Shocking literally no one who has been paying any attention at all, Kamala Harris has reportedly decided to run for president in 2020.
While Harris said during a Friday visit to MSNBC's Morning Joe that she'll make her decision "soon," NBC News reports, sources close to the Democratic Senator from California told San Francisco's KCBS Radio that her decision has already been made. According to those sources, Harris will announce her campaign at a rally in Oakland on or around Martin Luther King Jr. Day -- i.e., Jan. 21.
Harris' campaign will probably be welcomed by a lot of LGBTQ+ people. As a senator and California's Attorney General before that, she co-sponsored the Equality Act, declined to defend Proposition 8 in court, officiated California's first same-sex wedding post-Obergefell, co-sponsored a bill eliminating the "gay panic" defense from California courts, and followed the Obama administration's guidance to states on trans students, among other examples.
But Harris also used the office of the Attorney General to block two different incarcerated trans women from accessing the life-saving surgeries they'd been prescribed by their doctors. Harris is also one of the architects of litigation and policy that have pushed already marginalized sex workers even further into the margins, where their disproportionately high rates of sexual violence are only like to go up.
As California's Attorney General, Harris led the effort to shut down the adult personal ads on Backpage, a classified advertising website that sex workers say provided an affordable, accessible, and far safer alternative to street-based sex work. Harris later said she was "proud to support" the 2018 passage of FOSTA-SESTA, because it would "make it possible for victims and state prosecutors to hold online sex traffickers accountable." The purportedly anti-sex trafficking law prompted Craigslist to shut down its personals section, where some sex workers also chose to advertise, and precipitated the current crackdown on adult content on Facebook, Twitter, Tumblr, and Instagram.

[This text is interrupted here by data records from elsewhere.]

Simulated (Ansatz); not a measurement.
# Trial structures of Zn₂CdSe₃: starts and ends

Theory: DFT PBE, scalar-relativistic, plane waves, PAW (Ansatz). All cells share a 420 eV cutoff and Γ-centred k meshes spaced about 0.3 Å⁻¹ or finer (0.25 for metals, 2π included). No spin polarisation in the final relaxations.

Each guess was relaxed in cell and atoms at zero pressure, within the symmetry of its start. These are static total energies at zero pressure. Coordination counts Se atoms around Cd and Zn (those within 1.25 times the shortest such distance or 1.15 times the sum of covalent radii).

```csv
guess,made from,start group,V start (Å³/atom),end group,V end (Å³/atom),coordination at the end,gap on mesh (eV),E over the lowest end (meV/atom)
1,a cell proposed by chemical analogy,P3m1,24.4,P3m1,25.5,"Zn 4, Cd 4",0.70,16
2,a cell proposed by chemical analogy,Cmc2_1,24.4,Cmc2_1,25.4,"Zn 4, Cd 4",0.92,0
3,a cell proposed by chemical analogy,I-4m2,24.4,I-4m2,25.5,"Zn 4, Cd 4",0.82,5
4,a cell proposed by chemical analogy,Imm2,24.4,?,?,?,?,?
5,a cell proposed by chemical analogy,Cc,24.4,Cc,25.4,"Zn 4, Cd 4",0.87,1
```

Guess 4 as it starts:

One in eight trans people have relied on sex work as their income at some point in their life, per this 2015 National Center for Trans Equality survey, and that one in eight are disproportionately trans women of color. Sex workers don't have to be a part of our acronym for us to care about them, but the fact is that a lot of us have engaged with sex work at some point in our lives. In this light, Harris' record of hostility towards sex workers should be considered a record of hostility towards LGBTQ+ people writ large -- something she should expect to address, should she decide to run for president in the coming weeks.